Graphic Design Career Opportunities
Graphic design has arguably existed since the time of cavemen when they produced images to share information and tell stories. While our conceptualization of graphic design has evolved significantly since then, using imagery to share a message remains as important as ever. Organizations, businesses, and schools all make use of a graphic designer’s technological skills and artistic vision to help them share their message and vision with their consumer base.
As a result of such a wide and varied need for the services of graphic designers, the field offers exciting opportunities for those who want to put their creativity and digital software skills to work. A career in graphic design offers a creative and fulfilling outlet for anyone who has a passion for bringing other’s ideas to life through imagery.
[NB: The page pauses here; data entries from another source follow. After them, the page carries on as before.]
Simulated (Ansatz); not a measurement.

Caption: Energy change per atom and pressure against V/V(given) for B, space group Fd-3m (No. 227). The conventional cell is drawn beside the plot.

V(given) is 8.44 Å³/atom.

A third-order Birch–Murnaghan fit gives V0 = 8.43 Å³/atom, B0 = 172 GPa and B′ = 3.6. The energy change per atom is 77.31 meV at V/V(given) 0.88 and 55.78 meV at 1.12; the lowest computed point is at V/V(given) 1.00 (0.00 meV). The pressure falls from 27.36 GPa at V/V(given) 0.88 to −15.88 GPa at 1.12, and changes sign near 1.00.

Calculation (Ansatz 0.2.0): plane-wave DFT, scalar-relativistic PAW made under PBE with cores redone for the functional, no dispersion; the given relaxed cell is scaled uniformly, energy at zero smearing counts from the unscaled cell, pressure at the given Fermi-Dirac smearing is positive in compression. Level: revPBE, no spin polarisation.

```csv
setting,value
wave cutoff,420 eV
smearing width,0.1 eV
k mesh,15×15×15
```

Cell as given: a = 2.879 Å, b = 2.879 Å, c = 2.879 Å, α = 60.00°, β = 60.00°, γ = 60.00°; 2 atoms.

What Does Someone do in a Graphic Design Career?
The role of a graphic designer is to create visual concepts in order to communicate with and pique the interest of a consumer. Designers can work independently or as part of a team. They primarily fulfill client needs by merging their creative ideas with skills and techniques in image software in order to succinctly and attractively convey a message or brand.
More specifically, there are many different types of projects that graphic designers might work on. From print media to solely digital work, one in this field might create:
- Books or magazines
- Reports from organizations/companies
- Visual branding, such as logos for businesses
Graphic designers have many responsibilities regardless of the type of design they do. While there may be some variation in roles and tasks depending on where they work, many graphic designers work on projects from inception to publication. Therefore, someone working in this role will take on most if not all of the following duties:
- Meet with clients and/or teams to determine the vision and scope of each project
- Utilize various programs, including layout, editing, and illustration software, to create a product that is aligned with the client’s brand and image
- Share the preliminary design with the client and/or team and solicit feedback
- Update the design based on the feedback
- Solicit final approval from the stakeholders and conduct a final evaluation of the project for errors prior to publishing
Level of Education for Graphic Design Career
Typically, a position in the field of graphic design requires a bachelor’s degree in fine arts. Most universities offer an undergraduate course of study in graphic design or a related field. Liberal arts colleges and technical schools typically offer these majors as well.
In some employment situations, though, a bachelor’s degree may not be necessary in order to work as a graphic designer. Particularly if one is self-employed and able to attract a client base primarily through their portfolio and reviews of previous work, they may be able to work without having achieved a bachelor’s degree.
Even if one does not need to have obtained an undergraduate degree to get started, they will require significant training in the various software programs that graphic designers use. Additionally, affiliation with an accredited degree program will likely provide opportunities for internships and mentored experiences which can help build and develop experience and a portfolio to attract clients.
In addition to degree programs, there are other ways to learn and add skills to the resume. There are many single courses, especially online, that focus on more specific design software or techniques and culminate in a certificate. These courses can provide foundational skills for new designers and professional development opportunities for seasoned designers.
Graphic Design Career Outlook
According to the U.S. Bureau of Labor Statistics [https://www.bls.gov/oes/current/oes271024.htm] data for 2019, graphic designers average about $56,510 per year in salary. Of course, this varies based on the geographic location and the pay at specific companies and organizations. States such as California and New York are among the highest paying and most employable in the field of graphic design.
Choosing a career as a graphic designer provides significant flexibility. Designers can be self-employed or work as part of a team at a firm or company. They can focus on one specific area of design or work with clients who require diverse forms of print or media. Additionally, a graphic designer is a job that can be done almost anywhere, especially in the age of remote video meetings, so working with clients or companies from around the country and world is feasible and will not always require relocation.
One side effect of the growing digital world is the number of people entering the field of graphic design. While the available software programs and techniques for manipulating images increases with technological advances, so does the population of twenty-first-century learners embarking upon degree programs to allow them to work in graphic design. Therefore, the U.S. Bureau of Labor Statistics projects that jobs in this field will decrease by about 4 percent over the next decade. However, the direct impact of this competition for jobs will vary according to geographic location and type of work.